And given BNY’s position at the forefront of capital markets, it can guarantee to clients the ability to operate with greater agility and support their long-term financial success.

The benefit to BNY’s corporate customers of real-time higher-value payments encompasses, inter alia, the management of large supplier transactions, moving wealth management or brokerage funds between accounts, funding payrolls, responding to unplanned liquidity needs, and ensuring the immediate settlement of obligations.

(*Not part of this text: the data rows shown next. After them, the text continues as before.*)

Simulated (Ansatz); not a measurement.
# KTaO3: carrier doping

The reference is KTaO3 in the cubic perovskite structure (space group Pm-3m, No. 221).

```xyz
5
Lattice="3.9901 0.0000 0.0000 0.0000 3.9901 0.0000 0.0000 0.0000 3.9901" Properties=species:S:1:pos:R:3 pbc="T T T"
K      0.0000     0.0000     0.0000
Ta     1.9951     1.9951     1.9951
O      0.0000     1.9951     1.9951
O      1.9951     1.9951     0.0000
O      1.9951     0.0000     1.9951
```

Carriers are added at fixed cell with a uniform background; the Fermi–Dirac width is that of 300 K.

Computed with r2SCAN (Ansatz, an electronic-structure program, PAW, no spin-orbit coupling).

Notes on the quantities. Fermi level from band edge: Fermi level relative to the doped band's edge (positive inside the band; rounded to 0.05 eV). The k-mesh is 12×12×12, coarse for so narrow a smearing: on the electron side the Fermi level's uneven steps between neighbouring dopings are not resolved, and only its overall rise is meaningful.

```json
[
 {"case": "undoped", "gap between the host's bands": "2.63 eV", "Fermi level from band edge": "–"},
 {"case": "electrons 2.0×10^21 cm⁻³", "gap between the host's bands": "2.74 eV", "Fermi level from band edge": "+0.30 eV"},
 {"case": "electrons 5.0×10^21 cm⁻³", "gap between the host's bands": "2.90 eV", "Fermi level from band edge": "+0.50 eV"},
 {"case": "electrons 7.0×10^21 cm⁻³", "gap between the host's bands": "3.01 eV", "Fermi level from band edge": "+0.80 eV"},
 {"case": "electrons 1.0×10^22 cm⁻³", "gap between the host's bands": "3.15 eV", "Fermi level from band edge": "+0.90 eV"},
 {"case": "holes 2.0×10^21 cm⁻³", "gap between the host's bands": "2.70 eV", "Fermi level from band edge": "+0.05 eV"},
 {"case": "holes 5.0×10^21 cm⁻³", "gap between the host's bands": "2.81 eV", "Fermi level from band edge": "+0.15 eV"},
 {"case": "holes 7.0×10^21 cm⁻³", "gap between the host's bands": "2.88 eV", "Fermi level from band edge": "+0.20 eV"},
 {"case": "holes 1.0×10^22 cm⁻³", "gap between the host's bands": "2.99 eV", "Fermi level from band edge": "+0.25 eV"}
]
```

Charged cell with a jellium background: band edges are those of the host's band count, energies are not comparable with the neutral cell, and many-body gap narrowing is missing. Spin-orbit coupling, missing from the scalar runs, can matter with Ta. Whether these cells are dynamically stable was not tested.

The importance to BNY of payments and its success in delivering on its status as a leading provider of global payments, liquidity management and trade finance services for financial institutions, corporations and the public sector, is borne out in the bank’s earnings. In fiscal 2025, the unit reported revenue of $2.0bn, up by 15% y-o-y, primarily reflecting higher net interest income and net new business.

Carl Slabicki, Head of Commercial, Global Payments & Trade at BNY, sets out the BNY value proposition and explains how BNY is so well positioned to benefit from the move to RTP, real-time settlement.

Carl Slabicki, Head of Commercial, Global Payments & Trade at BNY:

“Through the integration of payment rails such as RTP and FedNow, robust bank-level controls and API-driven data, we deliver seamless, around-the-clock liquidity, immediate access to funds and comprehensive messaging that streamlines both reconciliation and cash application processes.

As instant payment networks continue to evolve globally – expanding into cross-border transactions and tokenised deposits introducing greater programmability – BNY’s advanced orchestration, entitlement solutions and analytics help make sure that real-time payments become not only faster, but also more intelligent and secure.

This is especially crucial for managing complex, high-value financial flows with the highest standards of safety and efficiency.”

EPI: Why are 24/7 payments outpacing the rest of the financial services?

Carl Slabicki:

24/7 payments match modern expectations: instant experiences, embedded workflows and continuous liquidity. Real-time settlement cuts timing risk and operational friction, enabling straight‑through automation and better cash positioning. As rails expand (RTP, FedNow), bank operations modernise to process 24/7, and tokenized deposits add programmability, use cases scale – from disbursements to data‑rich B2B, making “faster” also measurably better for treasury.

EPI: How is digital cash emerging as connective infrastructure?

Carl Slabicki:

Digital cash – instant rails and tokenised deposits, connects value, data, identity and controls in programmable flows. Funds and rich remittance travel together, enabling event‑driven, atomic completion across ERPs, marketplaces and bank platforms. As networks enable 24/7 (including cross‑border instant) and tokens interoperate with other assets, treasury gains real‑time confirmation, policy‑based routing and trusted automation for working capital.

EPI: Why is interoperability across rails, ledgers and workflows a real challenge?

Carl Slabicki:

Standards for value, data, identity and controls differ across RTP, FedNow, ACH, card, cross‑border and tokenised ledgers, creating friction in routing, reconciliation and risk. Enterprises need a network‑agnostic experience with consistent entitlements, confirmations and messaging. The hard work is stitching workflows end‑to‑end, so outcomes are immediate and trusted regardless of path, enabling policy‑based routing across rails and tokens.

EPI: How is BNY positioned to win more market share?

Carl Slabicki:

BNY leads with enterprise‑grade orchestration: integrated APIs, consistent identity and messaging, and analytics built for instant payment finality. We abstract rail differences (RTP, FedNow, cross‑border), unify 24/7 bank operations, and add tokenised deposit programmability to scale use cases without re‑engineering. The result: tighter liquidity, fewer breaks, smarter automation, making BNY the safest, most interoperable fabric for complex, always‑on flows.